Case in point, the witch-hunt that O’Reilly recently survived suggests that communities can easily be turned into echo chambers for groupthink and channeled hostility. Without strong leadership, you’re liable to end up with a neverending succession of teapot tempests without accomplishing anything productive.

So, coming back to the meeting last night, we have goals in common, even if the path is not clear. Which is precisely the kind of opportunity in which leadership emerges — the kind that isn’t focused in any one individual but is shared among the individuals in the collective. In a very real sense, it is the BarCamp model of leadership, of self-determination, of personal responsibility and of realizing your own role in consciously creating circumstances for yourself.
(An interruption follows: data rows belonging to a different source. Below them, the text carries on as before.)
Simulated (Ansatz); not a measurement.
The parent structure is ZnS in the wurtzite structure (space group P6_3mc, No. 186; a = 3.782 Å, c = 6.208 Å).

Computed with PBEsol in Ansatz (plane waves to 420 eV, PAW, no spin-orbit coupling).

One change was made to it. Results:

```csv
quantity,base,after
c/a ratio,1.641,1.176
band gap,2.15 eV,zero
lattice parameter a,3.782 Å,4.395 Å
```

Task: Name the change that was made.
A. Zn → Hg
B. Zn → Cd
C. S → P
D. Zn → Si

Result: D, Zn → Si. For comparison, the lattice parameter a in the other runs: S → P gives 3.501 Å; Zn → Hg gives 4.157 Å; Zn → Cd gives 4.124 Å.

The point is this: open source leadership is not a contradiction, it’s just deeply misunderstood. And it seems high time that, as we open up to serving wider markets and communities, that we learn what it really means to embrace a kind of leadership that does not rely on traditional concentrations of power or of exclusivity or malevolent competition, but instead works to helps us each reach beyond ourselves to reveal each our own potentials. I don’t know clearly what it looks like, but I do think that Mitchell is on to something and that somehow, this little coworking experiment of ours might bring us steps closer to discovering just how open, modern leadership will actually bring us forward.

Where journalists and bloggers fear to roam

The lead off panel this morning at FING is about the media. Pretty broad, yes, but it’s interesting to see a representative of CNET paired with someone who seems to represent the avant-blog… i.e. that “citizen journalism” (which is not really journalism in my view, but local reportage) will eventually shrink the 250 or so Le Monde journalists currently on the roles (apologies if my comprehension is lacking as the French still foils me).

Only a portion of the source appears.